Here is an insightful article from today's Telegraph on the Palais Garnier.


Where the Phantom was born: the Palais Garnier

The underground lake; the deadly chandelier; the buried corpse...where do myth and reality overlap at the Garnier Opera House?

By Lucinda Everett

Published: 5:32PM GMT 17 Feb 2010

It began with the water. In 1861, Parisian workers attempting to lay the concrete foundations for a grand, 2,200-seat opera house in the centre of the city were baffled. The theatre had been commissioned by Emperor Napoleon III as part of his sweeping reconstruction of Paris, and 12,000 square metres of ground had been cleared. Yet a seemingly endless flow of water bubbled up from the swampy, newly cleared ground – and no one could do anything to stem it.

Thirteen years later, in 1874, architect Charles Garnier’s neo-baroque masterpiece, Le Palais Garnier, was finally complete. But rumours of a vast, fish-filled lake swirling beneath the building endured.

One Parisian who grew up with the rumour was the detective writer Gaston Leroux and in 1910 he would use it as the inspiration for his gothic love story The Phantom of The Opera.

In fact, historical and fictional events are so blurred in Leroux’s story that he was able to claim in his prologue (and on his death bed) that ‘the Opera ghost really existed’ – a claim that has left the Paris Opera, as it is now known, shrouded in mystery ever since.

Pierre Vidal, curator of the Palais Garnier’s museum and library, is more familiar than most with the myth of the Phantom’s watery lair but admits that the reality is rather less exciting.

He says the ‘lake’ is actually a huge, stone water tank created by the construction team after numerous failed attempts to pump the site dry. ‘The pressure of the water in the tank stops any more rising up the through the foundations, and the weight of the tank stabilises the building,’ he explains.

Today, the tank (which is covered, except for a small grate) is used by Paris’s fire fighters to practise swimming in the dark. And while Vidal concedes that the cellars are large enough to contain a makeshift home, they actually house the building’s technical rooms.
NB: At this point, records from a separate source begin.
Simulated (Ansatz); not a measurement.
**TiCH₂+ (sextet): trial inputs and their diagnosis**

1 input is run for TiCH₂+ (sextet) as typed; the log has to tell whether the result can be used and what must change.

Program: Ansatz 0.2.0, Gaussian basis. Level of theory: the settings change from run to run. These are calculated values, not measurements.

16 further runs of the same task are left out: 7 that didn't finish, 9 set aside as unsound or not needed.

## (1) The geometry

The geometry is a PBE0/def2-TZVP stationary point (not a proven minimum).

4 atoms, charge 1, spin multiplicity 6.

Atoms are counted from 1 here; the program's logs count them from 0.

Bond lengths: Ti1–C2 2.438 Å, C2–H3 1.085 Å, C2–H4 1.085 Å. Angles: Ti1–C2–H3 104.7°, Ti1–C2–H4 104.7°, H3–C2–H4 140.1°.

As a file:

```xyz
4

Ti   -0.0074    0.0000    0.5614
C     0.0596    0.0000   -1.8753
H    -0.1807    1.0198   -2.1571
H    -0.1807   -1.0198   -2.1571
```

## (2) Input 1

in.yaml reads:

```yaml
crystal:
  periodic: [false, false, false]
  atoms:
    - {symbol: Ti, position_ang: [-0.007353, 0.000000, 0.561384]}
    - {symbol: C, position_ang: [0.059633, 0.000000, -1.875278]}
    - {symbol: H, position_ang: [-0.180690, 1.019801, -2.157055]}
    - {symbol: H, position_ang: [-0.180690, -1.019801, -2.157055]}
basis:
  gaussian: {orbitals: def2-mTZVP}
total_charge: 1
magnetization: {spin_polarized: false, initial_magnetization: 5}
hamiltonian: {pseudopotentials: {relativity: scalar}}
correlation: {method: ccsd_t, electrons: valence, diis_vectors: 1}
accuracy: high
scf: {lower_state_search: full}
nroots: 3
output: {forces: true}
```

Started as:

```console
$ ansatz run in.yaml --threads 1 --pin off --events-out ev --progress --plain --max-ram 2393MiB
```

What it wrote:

Olivia Temple, who looks after the archive of Maria Bjornson (the late designer of Andrew Lloyd Webber’s original West End stage production), visited the Palais Garnier’s cellars in 2005 and understood immediately how they could have inspired Leroux. ‘It was completely convincing that somebody could have lived down there,’ she recalls.

‘There were alcoves and arches that I’m sure had passageways that very few people would have bothered to explore. And it’s bound to stretch out under the streets of Paris and join up with other watery cellars. Somebody like the Phantom could have had the run of it.’

But Temple admits they have lost a lot of their eeriness. ‘Because of health and safety rules, there are rather horrid bright lights down there now,’ she explains. ‘It has definitely washed away the gloom of those netherworld regions and you don’t get the feeling of what it must have been like when it was just lit with candles.’

Further inspiration for Leroux’s story came in 1896, when the counterweight from the building’s grand chandelier fell, killing a construction worker. Leroux wove the incident into the novel’s climactic moment, during which Erik (the Phantom) kills an audience member by causing a chandelier to fall during a performance and, in the furore that follows, kidnaps Christine, dragging her down to his underground home.

However, perhaps the most ingenious blending of fact and fiction in The Phantom of the Opera is in the prologue, when Leroux mentions the burying of phonographic recordings in the cellars of the opera house. He explains that, while the cellar is being prepared to house the recordings, a corpse is uncovered that is identified as Erik’s.

There may not have been a body, but the burying of recordings did take place. In 1907, the Gramophone Company sealed 24 records in two containers and locked them in the cellars of the opera house, to be opened 100 years later. In 2007, the containers were opened and the records digitised by EMI, which released the collection as Les Urnes de l’Opera.

Today, many remain unsure where the Palais Garnier’s history ends and Leroux’s story begins, and Vidal regularly receives calls asking him if the story is true. ‘We don’t like to break the illusion,’ he says, ‘but nobody has seen a ghost in the opera house. Although we do blame the “Phantom†as a joke if something inexplicable happens.’

There is, however, one element of Leroux’s story that holds some truth, and which Temple can bear witness to: the Palais Garnier’s water tank is home to a large, white catfish, which is fed by the opera house staff and can be spotted swimming past the open grate from time to time.